Learn English – ny difference between “endure + gerund” and “endure + infinitive”


Many if not all sources state that to endure is followed by a gerund.

In OALD, however, there's an example for both:

endure doing something He can't endure being defeated.
endure to do something He can't endure to be defeated.

I search the Internet but didn't find any other reliable sources that second this.

I checked COCA and found out the use of infinitive has indeed less frequency, but actually the results for both are so little (47:25) that I wouldn't say that this gives any conclusion.

Anyhow, my question is if there's a subtle difference between using gerund or infinitive?
And can anyone explain why all sources (that discuss gerund vs infinitive) state that endure is followed by a gerund, although infinitive is possible as well?

Best Answer

I guess I can answer my question myself.

There is a subtle difference between gerund and infinitive. It's just a matter of talking about real or possible experiences.
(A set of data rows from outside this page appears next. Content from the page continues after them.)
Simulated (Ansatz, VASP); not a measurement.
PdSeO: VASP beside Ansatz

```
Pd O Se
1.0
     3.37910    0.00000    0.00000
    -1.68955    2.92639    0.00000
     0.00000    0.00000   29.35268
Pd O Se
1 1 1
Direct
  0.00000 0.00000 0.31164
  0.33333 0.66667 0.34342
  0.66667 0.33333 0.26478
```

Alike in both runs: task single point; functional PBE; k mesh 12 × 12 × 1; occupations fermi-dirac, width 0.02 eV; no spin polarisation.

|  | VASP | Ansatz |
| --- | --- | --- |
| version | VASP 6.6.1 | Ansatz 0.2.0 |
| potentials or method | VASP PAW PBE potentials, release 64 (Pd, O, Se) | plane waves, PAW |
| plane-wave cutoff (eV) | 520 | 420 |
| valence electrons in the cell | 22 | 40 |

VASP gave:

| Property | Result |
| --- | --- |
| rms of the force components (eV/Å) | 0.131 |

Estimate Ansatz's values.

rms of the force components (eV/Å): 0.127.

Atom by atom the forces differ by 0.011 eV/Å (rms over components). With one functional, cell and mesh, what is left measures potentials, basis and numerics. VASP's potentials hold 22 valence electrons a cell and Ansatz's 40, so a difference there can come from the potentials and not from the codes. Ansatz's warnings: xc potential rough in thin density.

I can't endure having cats in my house.

This sentence basically indicates that I don't like having any cats in my house in general and you can be sure that I don't have any cats (in my house).

I can't endure to have cats in my house when my grandchild spends a weekend at my house.

This sentence indicates that I may have cats and, if so, that they probably live in my house. But for some reason I dislike having them in my house when my grandchild is around. Probably, they've got an allergy to cats.